European Days of Jewish Culture / European Days of Jewish Culture 2024


While an astonishing exhibition devoted to “sexuality and Jewish positions” comes to an end in October, the Jewish Museum Berlin is preparing an exhibition on Kafka for the end of 2024. Marking the 100th anniversary of the writer’s death, the exhibition encourages dialogue between contemporary art and the central themes of his work, which are still very relevant today. Interview with Shelley Harten, curator at the Jewish Museum Berlin.

Outside view of the Jewish Museum
Exterior of the Jewish Museum Berlin. Photo by Jens Ziehe, courtesy of the JMB

Jguideeurope: In December, the Museum is presenting an exhibition dedicated to Kafka and contemporary art. What motivated such an approach?
Shelley Harten:
The exhibition ties into the global Kafka celebrations marking the centenary of the author’s death. It creates a dialogue between Kafka and visual artists about questions of access to the arts and to being an artist. On his deathbed Kafka worked on his last publication “The Hunger Artist” containing stories on this very topic, showing how central these questions were to his work and to gaining access to it today. The topic of access, gaining or being refused entrance, infiltrations and overlapping private and public spheres, has become even more relevant today in a digital age. So the motivation for this exhibition lies in merging Kafka’s world of imagination with our understanding of art and society today.

Who are the partners participating?
We are very honored to work together with the three central libraries that hold Kafka’s manuscripts today – the Bodleian Library Oxford, the National Library of Israel and the German Literature Archive in Marbach. Four leading Kafka experts contribute to the Museum’s publication and online feature – Reiner Stach, Carolin Duttlinger and Vivian Liska for the catalogue and Hans-Gerd Koch for the Museum’s website “Jewish Places”.

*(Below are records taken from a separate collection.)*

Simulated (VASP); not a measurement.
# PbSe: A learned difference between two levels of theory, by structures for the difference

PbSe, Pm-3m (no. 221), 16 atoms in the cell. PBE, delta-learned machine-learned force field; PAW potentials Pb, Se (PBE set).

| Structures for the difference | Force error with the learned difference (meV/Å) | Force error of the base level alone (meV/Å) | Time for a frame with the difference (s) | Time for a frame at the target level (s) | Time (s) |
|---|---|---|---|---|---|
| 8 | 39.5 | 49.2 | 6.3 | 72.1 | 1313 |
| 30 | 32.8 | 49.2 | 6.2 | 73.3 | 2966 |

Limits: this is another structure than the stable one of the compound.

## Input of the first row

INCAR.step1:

Can you present us some of the objects shown at the exhibition?
We will show over 30 manuscripts and some drawings by Kafka – a unique selection that traces different facets of his work and life, including one of the notebooks of “Das Schloss” and of “Der Verschollene (Amerika)” as well as excerpts from the letter to the father and his Hebrew vocabulary notebooks. They will be shown alongside contemporary artworks by artists such as Cory Arcangel, Guy Ben-Ner, Hito Steyerl, Maria Lassnig with Duchamp’s Boîte-en-valise as a transition piece from the world of thoughts and books to the world of visual arts. I hope for interesting conversations between the works of art – for example Hito Steyerl’s work “Strike” coming together with Kafka’s “Oklahoma” chapter of “Amerika” and the question: is everyone welcome to become an artist?